You should also make sure that excessive clutter, in general, is kept at bay. When there is far too much clutter in a garage, there is less room for ventilation- and we all know what happens when there is a lack of ventilation in a garage.
So go ahead and do some spring cleaning year-round and always make sure that your garage is kept neat and tidy to avoid the potential pitfall of high humidity levels.
8. Install a Floor Coating
Last but not least, you may want to consider installing a specialty floor coating to your garage. Some floor coating options, like polyaspartic floor coating, can keep your garage from becoming far too humid. (Polyaspartic technology is similar to polyurethanes.
Aside from being able to whisk excess moisture out of your garage, specialty floor coatings can help to protect your garage floors from becoming damaged over time.

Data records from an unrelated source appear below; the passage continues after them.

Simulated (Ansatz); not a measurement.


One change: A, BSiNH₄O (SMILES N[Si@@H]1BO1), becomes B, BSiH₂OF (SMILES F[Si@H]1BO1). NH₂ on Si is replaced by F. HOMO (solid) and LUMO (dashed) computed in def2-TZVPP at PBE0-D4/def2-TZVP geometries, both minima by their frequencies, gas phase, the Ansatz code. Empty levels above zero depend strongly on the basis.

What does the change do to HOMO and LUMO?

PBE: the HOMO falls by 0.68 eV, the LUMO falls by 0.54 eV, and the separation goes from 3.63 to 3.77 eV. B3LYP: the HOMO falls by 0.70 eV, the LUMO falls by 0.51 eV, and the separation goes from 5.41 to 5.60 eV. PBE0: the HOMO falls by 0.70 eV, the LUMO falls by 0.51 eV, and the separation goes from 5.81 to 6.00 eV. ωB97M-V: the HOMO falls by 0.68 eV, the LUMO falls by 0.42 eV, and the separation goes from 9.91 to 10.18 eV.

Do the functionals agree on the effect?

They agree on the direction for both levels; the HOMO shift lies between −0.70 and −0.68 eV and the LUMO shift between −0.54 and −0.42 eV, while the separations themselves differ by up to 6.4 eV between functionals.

They act as a protective covering that defends splits and cracks while locking in moisture and keeping it from raising humidity levels in your garage. They also look great, so there is that!
High humidity levels in your garage are not only uncomfortable, but they can be damaging, too. Excessive humidity can lead to corrosion and mildew or mold growth. It can also lead to the rest of your home warming up. Luckily, you can avoid high humidity levels by increasing ventilation, getting rid of moisture using an A/C or dehumidifier, installing vapor diffusers, checking for leaks and inspecting the drainage system, installing a floor coating and keeping the garage clean.